Clocks and watches originally had a single hand. Obviously, this made it hard to tell time accurately. Until the minute hand was invented.

I came up with another way to read the minutes without a minute hand. Since the position of the hour hand past the hour marking implies the minutes... zooming into the hour hand shows minutes at a better resolution. For example, at 6:30 the tick marks will show the hour hand to be half way between 6 and 7. While at 7:05 you can zoom in to see the tick marks showing 5 minutes past 7.

The Math​

Definitions
Viewportcircular window of fixed size
Dviewport diameter
Rviewport radius
Clock facethe numbers, tick markings, and the hour hand together
rdistance between viewport center and midpoint of chord to be zoomed (chord offset)
tautime "angle" in radians of hour hand from polar axis (3 o'clock)
alength of the chord
Sscale factor
chord diagram

SOURCE: Weisstein, Eric W. "Chord." From MathWorld--A Wolfram Web Resource. https://mathworld.wolfram.com/Chord.html

Zooming the clock face is simply done by enlarging a circular segment centered where the hour hand is pointing. In the image above the time would be 1:30.

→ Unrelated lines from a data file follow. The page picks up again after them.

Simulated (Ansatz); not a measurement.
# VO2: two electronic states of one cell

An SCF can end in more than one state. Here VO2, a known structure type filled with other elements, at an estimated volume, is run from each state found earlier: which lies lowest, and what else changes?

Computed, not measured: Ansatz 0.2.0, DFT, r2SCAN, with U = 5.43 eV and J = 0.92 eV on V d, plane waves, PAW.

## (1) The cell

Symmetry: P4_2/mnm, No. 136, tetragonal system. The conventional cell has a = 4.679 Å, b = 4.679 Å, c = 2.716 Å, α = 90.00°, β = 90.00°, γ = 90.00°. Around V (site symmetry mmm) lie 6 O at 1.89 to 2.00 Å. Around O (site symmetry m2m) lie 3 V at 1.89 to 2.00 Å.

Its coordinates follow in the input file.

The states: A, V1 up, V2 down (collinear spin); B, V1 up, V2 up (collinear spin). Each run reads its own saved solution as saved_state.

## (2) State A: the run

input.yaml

I take the chord and enlarge it to be congruent with the view port diameter. So to scale the chord from a to D the whole clock face must be scaled by D/a (i.e. a(D/a) = D).

The chord is determined when the user chooses r. We need an expression for the value of a given r.

Easy! Pythagorean theorem:

R^2 = r^2 + (a/2)^2
a/2 = sqrt(R^2 - r^2)
a = 2sqrt(R^2 - r^2)

So now we have the scale factor:

S = D/a 
= 2R / (2sqrt(R^2 - r^2))
= R / sqrt(R^2 - r^2)

Next we need to slide the midpoint of the chord onto the center of the viewport.

It might help to think of the midpoint in polar coordinates as (Sr, tau). Yes, I scaled by S. With a simple change of coordinates we have:

dx = Sr cos(tau)
dy = Sr sin(tau)

Course and Fine adjustment of r​

Using a slider to change r linearly is a bad user experience. At low zoom the clock face moves very little and at high zoom the clock face moves too much. If you graph the scale function It is easy to see why this happens. S(r) grows quickly and is also concave up.

It would be better for the value of r to change more quickly at low zoom (course adjustment) and more slowly at high zoom (fine adjustment).

This can be done by letting the user input a zoom value rather than let them input r directly. Now we can map the zoom value any way we want with a function f(z) = r.

I would like to take z to be in [0,1] and f(1) = p, where 0 < p < 1 and pR is the max chord-offset allowed. f should be monotonically increasing, concave down, with an inflection point somewhere around 0.1, and preferably asymptotic to 1. Notice f will be multiplied by R to give the final chord offset.

A good candidate function is 1 - 1/(z + 1).

So I'll start applying transformations to get the desired properties.

f(1) = p = 1 - 1/(kz + 1)
... algebra ...
k = p / (1-p)

f(z) = 1 - 1/(pz/(1-p) + 1)
... algebra ...
= 1 - (1-p)/(pz + 1 - p)
... algebra ...
= pz / (pz + 1 - p)

Finally to get the actual chord offset we take Rf(z).

That's all folks!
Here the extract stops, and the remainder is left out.